As recently as 2015, there were no cinemas in Cameroon and filmmakers bold enough to brave the odds could only get their movies across to audiences through DVDs.

Indeed, that reality was true across many African countries where many cinemas had shuttered after a vibrant reign in the 1960s and 1970s. For example, there were up to seven cinemas in Yaoundé, Cameroon’s capital city alone, back in the 1960s. Cinema chains started to return in several countries in the mid 2000s but that progress has not come at an even pace. Whereas a country like South Africa is home to scores of movie theaters and on the back of Nollywood’s success, Nigerian entrepreneurs have been rebuilding its homegrown theaters, across much of Francophone Africa, theaters had all but disappeared.

But that’s slowly changing with international media and tech giants making a play for a youthful market with over 120 million people across 24 countries in West and Central Africa. Orange, the dominant French telecoms giant in Francophone Africa, is partnering with CanalOlympia, the cinema network owned by French media giants Vivendi, to equip its chain of eight 300-seater cinemas which have been opened in the past two years across seven French-speaking countries, including two in Cameroon. Vivendi plans to grow its chain of cinemas in the region to 20 by the end of the year.

As an added feature, moviegoers will also be able to buy tickets with Orange Money, the mobile money service with 37 million users. The involvement of Orange Studios, the company’s film-focused subsidiary, in local Francophone film industries has included funding local filmmakers through co-productions and launching video streaming services in Senegal and Ivory Coast.

A larger spread of cinemas is critical for local African film industries as they offer filmmakers a  significant revenue stream that’s crucial to making profits. Releasing movies straight to DVDs typically leaves filmmakers at the risk of losing profits to piracy and, with weak intellectual property laws and enforcement culture, it’s a problem that persists.
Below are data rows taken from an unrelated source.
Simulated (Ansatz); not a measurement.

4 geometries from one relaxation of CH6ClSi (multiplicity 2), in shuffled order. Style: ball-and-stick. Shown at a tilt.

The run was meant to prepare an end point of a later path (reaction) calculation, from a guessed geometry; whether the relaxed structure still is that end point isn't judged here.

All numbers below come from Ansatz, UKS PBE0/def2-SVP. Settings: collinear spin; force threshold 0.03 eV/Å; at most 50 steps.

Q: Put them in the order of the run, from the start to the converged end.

There’s ample evidence of what’s possible in the long-term if the cinema culture takes hold again as it has in parts of the continent. This year, Marvel’s hit movie Black Panther has grossed over $9 million across the continent. It’s not just American blockbusters either. Nigeria, home to Nollywood, the continent’s largest movie industry, is starting to see a new generation of movies and filmmakers break local and international box office records.